The ascendancy of the back-office to the front page has been a dramatic and interesting dynamic in our industry over the past decade.

Portfolio administration has revolutionised on the back of technological advances that have ultimately helped liberate financial planners from the administration outcomes of offering clients appropriate investment choice in a complex and changing regulatory environment.

From a helicopter view, the rate of growth and change in the Australian wealth management industry has been nothing short of tremendous. Since 1991, Australia’s investment fund assets have more than quadrupled. In

March 2006, total consolidated assets under management topped $1 trillion. Just five years ago platforms

comprised half the total retail funds under management (FUM). They now represent three-quarters of the market.

With the pace of change this impressive, it is often easy to forget how far we have come.

Ten years ago there was no such thing as a wrap platform. Master trusts were establishing themselves among financial planners, while a significant number of investors and their advisers accessed retail managed funds directly through fund managers. Today, almost half a million Australians invest using a wrap-type service, largely because they offer a more simple, effective and often cheaper way to manage a diversified portfolio. According to Standard and Poor’s, the total platform industry represented over $375 billion at the end of December, with the largest four players — BT, AMP, CBA and NAB — accounting for over half this amount. Super growth So what’s behind the phenomenal growth?

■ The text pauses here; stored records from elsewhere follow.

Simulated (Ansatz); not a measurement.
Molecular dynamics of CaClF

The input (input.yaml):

There’s no denying that in recent years markets have been good. Over the past 10 years the ASX 200 has more than doubled, currently sitting around the 6,000 mark (see graph p34). And yes, Australia’s mandated super system has significantly contributed to the industry growth. According to the Australian Prudential Regulation Authority, total superannuation assets in Australia increased by $149 billion during the year to June 2006, reaching $912 billion. If the growth rate experienced over the past year is the same this year, the size of the market will be closer to $1.1 trillion by June. However, our clients tell us that the phenomenal growth in the use of wrap platforms has as much to do with the functional, simple and efficient way in which wraps do what they were designed to do: administer an investor’s portfolio through a single interface. The current success of platforms and the predicted rise in their popularity and use can be attributed to the significant investment choice on offer, new standards in the regular and accessible disclosure of fees and charges and, increasingly, their ability to reduce costs to investor. Wraps are the planner’s window to the world of superannuation and investments, allowing them to buy, sell, manage and report on their clients’ portfolios.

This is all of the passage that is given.